Question

Derive the expression for voltage gain of a transistor amplifier in CE configuration terms of the load resistance ${R_L}$, current gain ${\beta _\alpha }$ and input resistance. Explain why input and output voltages are in opposite phases.

Answer 1

Hint: Here, we will use Kirchhoff’s law to derive the expression for a voltage gain of a transistor amplifier in CE configuration. Also, keep in mind that an amplifier is a device that is used to increase the amplitude of the input signal.

Complete step by step solution:
As we know, the operation of a transistor as an amplifier is possible only if we fix its operating point in the middle of its active region.

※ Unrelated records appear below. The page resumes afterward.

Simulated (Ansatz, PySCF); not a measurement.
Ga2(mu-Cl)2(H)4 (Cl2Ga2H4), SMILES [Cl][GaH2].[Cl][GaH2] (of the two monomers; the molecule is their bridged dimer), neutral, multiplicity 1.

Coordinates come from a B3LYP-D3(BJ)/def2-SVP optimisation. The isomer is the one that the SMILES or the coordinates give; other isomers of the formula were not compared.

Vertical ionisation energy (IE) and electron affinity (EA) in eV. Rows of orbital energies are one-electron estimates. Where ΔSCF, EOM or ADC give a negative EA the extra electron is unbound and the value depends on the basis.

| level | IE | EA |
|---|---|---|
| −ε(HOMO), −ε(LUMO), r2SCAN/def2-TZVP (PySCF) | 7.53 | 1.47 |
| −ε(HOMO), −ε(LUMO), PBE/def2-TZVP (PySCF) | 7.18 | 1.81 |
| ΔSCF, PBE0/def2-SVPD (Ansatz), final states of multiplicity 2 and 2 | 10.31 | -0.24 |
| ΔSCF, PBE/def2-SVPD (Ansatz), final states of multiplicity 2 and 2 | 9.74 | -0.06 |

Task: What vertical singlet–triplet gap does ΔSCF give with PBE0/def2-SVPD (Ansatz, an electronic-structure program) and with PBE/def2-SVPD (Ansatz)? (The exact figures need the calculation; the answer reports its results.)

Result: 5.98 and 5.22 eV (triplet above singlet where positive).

Now, we all know that amplifiers are used to amplify the alternating signals. Therefore, we will superimpose the ac input signal ${v_i}$ on ${v_{BB}}$. The output will be taken between the collector and ground.
Now, for an amplifier, we will take ${v_i} = 0$.
Hence, using Kirchhoff’s law to the output loop, we get
${V_{CC}} = {V_{CE}} + {I_C}{R_L}$
Now, using Kirchhoff’s law to the input loop, we get
${V_{BB}} = {V_{BE}} + {I_B}{R_B}$
Here, when ${V_i}$ is not zero, we get
${V_{BB}} + {v_i} = \left( {{V_{BE}} + \Delta {V_{BE}}} \right) + \left( {{I_B} + \Delta {I_B}} \right){R_B}$
Or ${V_{BB}} + {v_i} = {V_{BE}} + {I_B}{R_B} + \Delta {V_{BE}} + \Delta {I_B}{R_B}$
Here, the change in ${V_{BE}}$ can be related to the input resistance ${r_i}$ and the change in ${I_B}$ is given by
$\Delta {V_{BE}} = \Delta {I_B}{r_i}$
So, we will get
${V_{BB}} + {v_i} = {V_{BE}} + {I_B}{R_B} + \Delta {I_B}({R_B} + {r_i})$
Now, we will get the value of ${v_i}$ as
${V_{BB}} + {v_i} - {V_{BB}} = {V_{BE}} + {I_B}{R_B} + \Delta {I_B}({R_B} + {r_i}) - {V_{BE}} - {I_B}{R_B}$
$ \Rightarrow \,{v_i} = \Delta {I_B}({R_B} + {r_i})$
$ \Rightarrow \,{v_i} = r\Delta {I_B}$

Now, we can say that a change in ${I_B}$ causes a change in ${I_C}$. Therefore, we define will a new parameter ${\beta _{ac}}$ which is also similar to ${\beta _{dc}}$, as
${\beta _{ac}} = \dfrac{{\Delta {I_C}}}{{\Delta {I_B}}} = \dfrac{{{i_C}}}{{{i_B}}}$
This equation is also known as the current gain ${A_i}$. Usually, ${\beta _{ac}}$ remains close to ${\beta _{dc}}$ in the linear region of the output characteristics. Now, the change in ${I_C}$due to a change in ${I_B}$ leads to the change in ${V_{CE}}$ and the voltage drop across the resistor ${R_L}$, because ${V_{CC}}$ is fixed.

We can see the changes in the equation given below
$\Delta {V_{CC}} = \Delta {V_{CE}} + {R_L}\Delta {I_C}$
Here, if we consider $\Delta {V_{CC}} = 0$,
 $\therefore \,\Delta {V_{CE}} = - {R_L}\Delta {I_C}$
Now, we know ${\beta _{ac}} = \dfrac{{\Delta {I_C}}}{{\Delta {I_B}}}$
Therefore, value of $\Delta {I_C}$from this equation to the above equation, we get
${v_0} = \Delta {V_{CE}} = - {\beta _{ac}}{R_L}\Delta {I_B}$
Therefore the voltage in the amplifier is given by
${A_v} = \dfrac{{{v_0}}}{{{v_i}}}$
$ \Rightarrow {A_v} = \dfrac{{\Delta {V_{CE}}}}{{r\Delta {I_B}}}$
$ \Rightarrow {A_v} = \dfrac{{ - {\beta _{ac}}{R_L}}}{r}$

Here, the negative sign shows that the output voltage is in the opposite phase to the input voltage.

Note: Consider that we apply an input signal voltage ${V_i}$ to the emitter-base circuit. We will observe that there will be a change in base current and collector current respectively.
Also, when the input voltage increases, the current through the base-circuit also increases. This will lead to a fall in the voltage between the collector and emitter terminals.